BillChan226 / HALC

[ICML 2024] Official implementation for "HALC: Object Hallucination Reduction via Adaptive Focal-Contrast Decoding"
https://billchan226.github.io/HALC
MIT License
54 stars 1 forks source link

Hello, this is a very good job. May I ask, which specific file is HALC in? Can readme write it more clearly? #2

Open qppwdd0324 opened 3 months ago

BillChan226 commented 3 months ago

Hi,

Thanks for your interest in this project!!

Sorry if the Readme is not written clear enough, here is a snippet from Readme which describes how to run caption generation for CHAIR and POPE.

:chair: Running CHAIR evaluation for LVLMs object hallucination

Following Evaluating Object Hallucination in Large Vision-Language Models, we used "Please describe this image in detail." as the prompt to query LVLM for captions of the 500 images randomly sampled from COCO 2014 Val datast. Under root directory, run

python run_scripts/caption_generation.py --model [LVLM Backbone] --data_path [COCO_DIR] -d [Decoding Strategy] --num_samples 500 --seed [SEED] --gpu-id [GPU_IDs] --output_dir ./generated_captions/ --debugging 1

--debugging 1 will print the intermediate hallucination correction process of HALC.

:man_in_tuxedo: Running POPE evaluation for LVLMs object hallucination

Since OPOPE evaluates directly based on the caption generated for each image, it follows the caption generation procedure for CHAIR and differs in the subsequent metric calculation. To collect samples for the conventional POPE evaluation, under root directory, run

python run_scripts/pope_eval.py --model [LVLM Backbone] --data_path [COCO_DIR] -d [Decoding Strategy] --pope_type [random/popular/adversarial] --num_images 100 --seed [SEED] --gpu_id [GPU_IDs] --output_dir ./generated_captions/

You can also directly run the demo file here to test single image captioning. To run this demo, you can put the directory of the image you want to evaluate in this list, and then run

python run_scripts/demo_inference.py --model [LVLM Backbone] -d [Decoding Strategy] --seed [SEED]

We hope this would be helpful for you to run HALC and we will improve the Readme later to be more clear. If there's further questions please don't hesitate to ask:)

qppwdd0324 commented 3 months ago

Thank you for your prompt reply. May I ask what these functions in halc.py represent? Their comments are the same: "The method uses a list of context windows rooted from the DINO detection one and applies the contrasting decoding method to each context window pair to get a list of contrasting logits. Then we use the..." ![Uploading 捕获.JPG…]()

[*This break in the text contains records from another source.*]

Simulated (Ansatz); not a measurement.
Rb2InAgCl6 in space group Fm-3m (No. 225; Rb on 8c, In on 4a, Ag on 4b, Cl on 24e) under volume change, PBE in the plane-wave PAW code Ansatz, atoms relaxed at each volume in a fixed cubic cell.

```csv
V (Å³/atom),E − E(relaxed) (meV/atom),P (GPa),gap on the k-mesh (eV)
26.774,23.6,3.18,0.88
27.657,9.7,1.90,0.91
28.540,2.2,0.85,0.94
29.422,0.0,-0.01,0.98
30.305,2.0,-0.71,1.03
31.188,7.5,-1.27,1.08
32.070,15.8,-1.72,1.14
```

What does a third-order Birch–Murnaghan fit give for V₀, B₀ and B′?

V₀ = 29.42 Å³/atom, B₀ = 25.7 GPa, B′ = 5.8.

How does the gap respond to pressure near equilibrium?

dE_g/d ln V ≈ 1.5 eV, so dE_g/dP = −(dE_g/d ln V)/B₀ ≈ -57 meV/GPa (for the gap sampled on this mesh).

BillChan226 commented 3 months ago

Sorry, the image seems not to be uploaded successfully. These functions with the same comment are mainly different contrasting methods to contrast the various sampled FOV logits with each other. You can view this line to see how they are being used. Eventually we have used the context_layer_double_multi_contrastive_decoding function as described in our paper.